It’s rare that a world leader knows the name of a junior minister in the British government – let alone is calling for them to be sacked. Yet that is the feat achieved by Tulip Siddiq, No. 4 in Rachel Reeves’ Treasury team.

The anti-corruption minister is now facing calls to resign from an unlikely source after the leader of Bangladesh condemned the use of properties gifted to her and her family by its former regime. Muhammad Yunus told the Sunday Times today that the London properties used by Siddiq should be investigated and returned if she is found to have benefited from ‘plain robbery’.

Yunus has some authority here: he, after all, is the Nobel peace-prize winning economist who has led the interim government of Bangladesh since last year. Who did he replace in the role?  None other than Tulip’s aunt, Sheikh Hasina, who, er, was removed in an uprising last year and stands accused of corruption and ‘crimes against humanity’. So much for that talk of a rules-based order.  Hasina is among those said to have benefited from a nuclear energy deal she brokered with Russia. Siddiq, the MP for Hampstead & Highgate, denies benefiting from the deal, which is being examined by Bangladesh’s Anti-Corruption Commission, or any other allegedly corrupt venture.

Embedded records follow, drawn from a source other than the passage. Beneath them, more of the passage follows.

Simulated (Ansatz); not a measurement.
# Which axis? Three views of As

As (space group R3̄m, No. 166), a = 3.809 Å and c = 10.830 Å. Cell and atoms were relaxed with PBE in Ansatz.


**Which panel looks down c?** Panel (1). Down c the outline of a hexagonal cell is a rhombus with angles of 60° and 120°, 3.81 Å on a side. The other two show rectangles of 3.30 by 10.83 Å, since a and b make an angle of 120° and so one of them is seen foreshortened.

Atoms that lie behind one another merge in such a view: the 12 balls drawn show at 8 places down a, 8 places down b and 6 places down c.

Yunus wants an apology from Siddiq. But with Tory leader Kemi Badenoch now warning of a diplomatic crisis, it seems less a matter of a simple ‘sorry’ and more a question of whether Tulip will still be a Labour MP in a week’s time. Tellingly, on the media round this morning, Science minister Peter Kyle refused to say that the government has full confidence in the Treasury minister, only that he has full confidence in the ongoing investigation by the Prime Minister’s ethics watchdog.

An early winner of the 2025 sack race perhaps?